Export of oilmeals has taken a sharp hit on costlier domestic meal prices and lack of export incentives. Experts see Indian oilmeal losing its conventional markets in South-East Asia and neighbouring nations due to higher prices.

The latest provisional data released by the Solvent Extractors’ Association of India (SEA) on Friday stated that oilmeal exports in November 2019 dipped a staggering 64 per cent to 126,128 tonnes from 353,405 tonnes in the same month last year.

The overall export of oilmeals during the April-November period is reported to be 1,652,599 tonnes, down 21 per cent from the 2,086,321 tonnes exported in the same period last year.

The blame for this sharp decline has been placed on the 35 per cent increase in the Minimum Support Price (MSP) for soybean over the past three years. Soymeal has a 25-30 per cent share in the country’s overall oilmeal exports.
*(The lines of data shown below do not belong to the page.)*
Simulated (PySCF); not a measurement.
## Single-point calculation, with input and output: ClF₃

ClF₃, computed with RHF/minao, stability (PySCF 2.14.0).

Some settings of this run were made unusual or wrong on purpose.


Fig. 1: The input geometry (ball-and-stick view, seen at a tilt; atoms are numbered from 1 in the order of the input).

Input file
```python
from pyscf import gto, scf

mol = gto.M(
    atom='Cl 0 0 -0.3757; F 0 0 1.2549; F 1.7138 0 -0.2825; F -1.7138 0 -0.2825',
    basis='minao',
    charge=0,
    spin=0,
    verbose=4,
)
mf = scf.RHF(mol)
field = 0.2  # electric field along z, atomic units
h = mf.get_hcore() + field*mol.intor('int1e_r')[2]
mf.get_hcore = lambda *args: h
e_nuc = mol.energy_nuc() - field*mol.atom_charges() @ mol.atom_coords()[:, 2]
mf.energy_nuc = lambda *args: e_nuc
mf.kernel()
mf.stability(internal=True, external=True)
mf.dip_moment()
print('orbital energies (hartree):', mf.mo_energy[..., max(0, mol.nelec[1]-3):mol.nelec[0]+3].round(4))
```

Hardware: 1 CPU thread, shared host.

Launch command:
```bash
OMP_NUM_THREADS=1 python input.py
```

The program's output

This has reflected on meal prices, as Soyabean meal has shot up by $84 per tonne over the past year from $365 a tonne FOB Indian ports in November 2018 to $449 last month.

The currency exchange rate didn't move much during this period.

Davish Jain, Chairman, The Soybean Processors Association of India, (SOPA) stated that Indian soymeal is no longer competitive enough to cater to regular markets at the current price levels.

“The continuous rise in MSP by more than 35 per cent in three years has led to higher seed prices. Also, this year there has been a lot of loss in standing crop due to incessant rains and a prolonged monsoon, even up to November. In the absence of our price parity for exports, no major contracts were undertaken in the beginning of the season. We will have to prune our export targets,” he said.

Jain believes that soyameal exports may fall as compared to previous years and may not even touch one million tonnes this year.

The SEA also noted that the drop in exports is due to non-competitiveness in international markets. “This is mainly due to disparity in export of oilmeals, specifically soyabean meal due to higher MSP of beans, which makes the domestic soyabean meal expensive in the international market compared to other origins,” said BV Mehta, Executive Director, SEA.

However, lack of export incentives is also hurting the interests of exporters. “We had pleaded with the government to continue the export support. But from August 1, 2019 no MEIS entitlements have been released by the government. There is a total blockage of funds of the exporter fraternity. This assistance was to the tune of 7 per cent, which was brought down from the earlier 10 per cent,” Jain said.

“We have been asking for support to be raised to 15 per cent so we can stay competitive in the export market,” he added.

SEA data revealed that there has been a sharp year-on-year decline in imports of Indian oilmeals in the April-November period by key countries, including Iran (-61%), Vietnam (-45%), Thailand (-22%) and Taiwan (-6%). However, there was growth of 20 per cent in oilmeal imports by South Korea.